Since Oxford is almost entirely flat (the few exceptions being St. Aldate's hill and Headington Hill) many students cycle. The prevalence of the Green Party has led to copious bike racks and cycle lanes so in general it's a safe place to cycle - although High Street is not for the faint hearted!!
Several of the large bike stores on the Cowley Road hold sales with "Freshers' Deals" at the start of each academic year one of which is hosted by the Oxford Union. In reality most freshers live close enough to the centre of town to never need a bike (unless they row) so these deals are more likely capitalised on by the 2nd and 3rd years. If you have an old embarrassingly-garish bike, it's probably a much better idea to bring that, as it's less likely to get nicked. A big D-lock is a good investment!
For girls in heels or students too drunk to cycle Oxford does have an incredibly comprehensive bus service, although it's also very expensive. The general services around Oxfordshire (such as the bus to Wallingford and Nuneham Courtenay) are actually quite economic (around £2.40 for a return to Nuneham Courtenay - 6 miles from the centre). Comparatively a return from St. Hugh's (around 1 mile from the centre) is £2 and to the Bingo Hall in Cowley (1.5 miles) is a similar price. Buses run to Abingdon, Blackbird Leys (read: the other side of Cowley), Jericho and beyond!

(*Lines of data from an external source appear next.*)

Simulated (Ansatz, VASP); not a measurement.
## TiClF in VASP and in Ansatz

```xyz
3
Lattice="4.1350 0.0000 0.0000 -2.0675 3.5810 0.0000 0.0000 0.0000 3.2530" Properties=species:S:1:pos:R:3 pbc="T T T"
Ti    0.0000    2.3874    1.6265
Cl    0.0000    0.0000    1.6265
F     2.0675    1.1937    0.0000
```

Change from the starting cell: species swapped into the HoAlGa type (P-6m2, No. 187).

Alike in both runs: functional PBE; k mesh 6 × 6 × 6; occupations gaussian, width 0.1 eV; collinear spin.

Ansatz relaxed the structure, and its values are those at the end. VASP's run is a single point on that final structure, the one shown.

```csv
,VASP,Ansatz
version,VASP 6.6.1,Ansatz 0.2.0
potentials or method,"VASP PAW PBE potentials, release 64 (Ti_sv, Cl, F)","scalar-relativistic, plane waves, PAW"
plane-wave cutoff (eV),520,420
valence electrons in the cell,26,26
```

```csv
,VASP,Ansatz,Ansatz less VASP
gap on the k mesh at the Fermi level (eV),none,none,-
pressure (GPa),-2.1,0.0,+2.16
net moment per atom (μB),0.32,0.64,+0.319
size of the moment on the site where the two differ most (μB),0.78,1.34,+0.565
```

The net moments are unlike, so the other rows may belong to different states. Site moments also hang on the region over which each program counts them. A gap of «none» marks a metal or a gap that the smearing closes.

Very few students bring cars to Oxford with them, as the requirement that we live within 6 miles of Carfax makes everything within bikeable distance, and few colleges provide parking. Students living out may be lucky enough to have one space per house but further than that is unlikely. Driving within Oxford presents its own difficulties, with a confusing one-way system and mediaeval town planning that irritatingly didn't take cars into account.
Links with London
The Oxford Tube to London runs several times an hour, as does the Oxford Express. Journey times vary upon the traffic (and hence time of day) but while Oxford - London Victoria can be managed in an hour, it's safest to assume the journey takes 1.5-2 hours if you need to be there on time. Look out for discounted ticket vouchers at Freshers Fair.
Trains leave from Oxford station to arrive in Paddington, a journey that takes 1 hour (weekend stopping trains can take substantially longer). The station is around a 10 minute walk from the centre.